• ADT definition

template <class item_type, int max_size>

class stack

{

stack();

boolean is_empty();

boolean is_full();

void push(item_type new_item);

item_type top();

void pop();

~stack();

};

• Stack is really a special type of list. Since we have already written the list type, let us use it to define stack operations.
• Inheritance allows us to reuse some of the list code.
• Three important features of Object Oriented Programming
  • Encapsulation
  • Inheritance
  • Polymorphism
• We have already looked at encapsulation.
  • Encapsulating data and function members in the type definition.
  • The old records/structs allowed only collection of data members
  • Because a data type is more than its data members. In fact, data type has little to do with the data members. It is not what it has, it is what it does that is important.
• Inheritance: Allows us to derive special types from more general types.
• The derived types are also called children.
• Let us that stack will be derived from the list

template <class item_type, int max_size>

class stack : public list<item_type,max_size>

{

void push(item_type new_item);

item_type top();

void pop();

};

• Automatically, all the data members and function members of the list are also data and function members of the stack
• stack inherits everything that list has
• stack needs a few additional operations, namely, push, pop, top. So we added them in the type definition above.
• We will assume that the top of the stack corresponds to the first item.

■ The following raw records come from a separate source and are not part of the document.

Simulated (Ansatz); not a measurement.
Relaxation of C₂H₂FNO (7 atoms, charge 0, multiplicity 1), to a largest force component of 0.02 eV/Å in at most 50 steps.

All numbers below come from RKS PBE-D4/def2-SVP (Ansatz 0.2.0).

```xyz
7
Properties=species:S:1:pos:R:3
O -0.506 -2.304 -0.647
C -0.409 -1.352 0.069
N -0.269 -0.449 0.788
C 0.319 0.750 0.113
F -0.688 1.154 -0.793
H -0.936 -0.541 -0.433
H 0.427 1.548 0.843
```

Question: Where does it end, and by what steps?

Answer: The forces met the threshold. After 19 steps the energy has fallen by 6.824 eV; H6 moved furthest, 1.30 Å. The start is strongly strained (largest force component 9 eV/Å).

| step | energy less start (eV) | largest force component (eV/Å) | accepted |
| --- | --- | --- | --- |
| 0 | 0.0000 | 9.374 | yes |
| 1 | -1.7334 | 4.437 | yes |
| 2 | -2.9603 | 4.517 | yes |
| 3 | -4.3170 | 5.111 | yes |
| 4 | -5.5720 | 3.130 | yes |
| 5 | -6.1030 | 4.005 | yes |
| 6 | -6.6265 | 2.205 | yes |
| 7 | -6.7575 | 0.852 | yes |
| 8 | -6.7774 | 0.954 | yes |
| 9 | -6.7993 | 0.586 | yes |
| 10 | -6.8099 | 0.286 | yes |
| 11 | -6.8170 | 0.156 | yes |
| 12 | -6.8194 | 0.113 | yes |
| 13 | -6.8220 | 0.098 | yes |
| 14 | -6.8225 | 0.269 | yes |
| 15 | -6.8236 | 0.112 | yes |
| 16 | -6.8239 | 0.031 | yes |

template <class item_type, int max_size>

class stack : public list<item_type,max_size>

{

public:

void push(item_type new_item)

{insert_before(new_item);}

item_type top()

{return current_item();}

void pop()

{erase();}

};

• Time requirement for push and pop is linear. Time requirement for the top is constant
• If we make the last element in the list to be the top of the stack

template <class item_type, int max_size>

class stack : public list<item_type,max_size>

{

public:

void push(item_type new_item)

{

if(is_empty()) insert_before(new_item);

else insert_after(new_item);

}

item_type top()

{return current_item();}

void pop()

{erase();cursor--;}

};

• Now we don't need to shift all the elements in the stack. So all operations are constant time.
• There is only one problem, the underlying array size is fixed to the maximum possible size. If we guessed it wrong, our stack will be full and useless in some cases. If the size requirements fluctuate from say 10 to 200, then we will be wasting a lot of space just to take care of the worst case situation.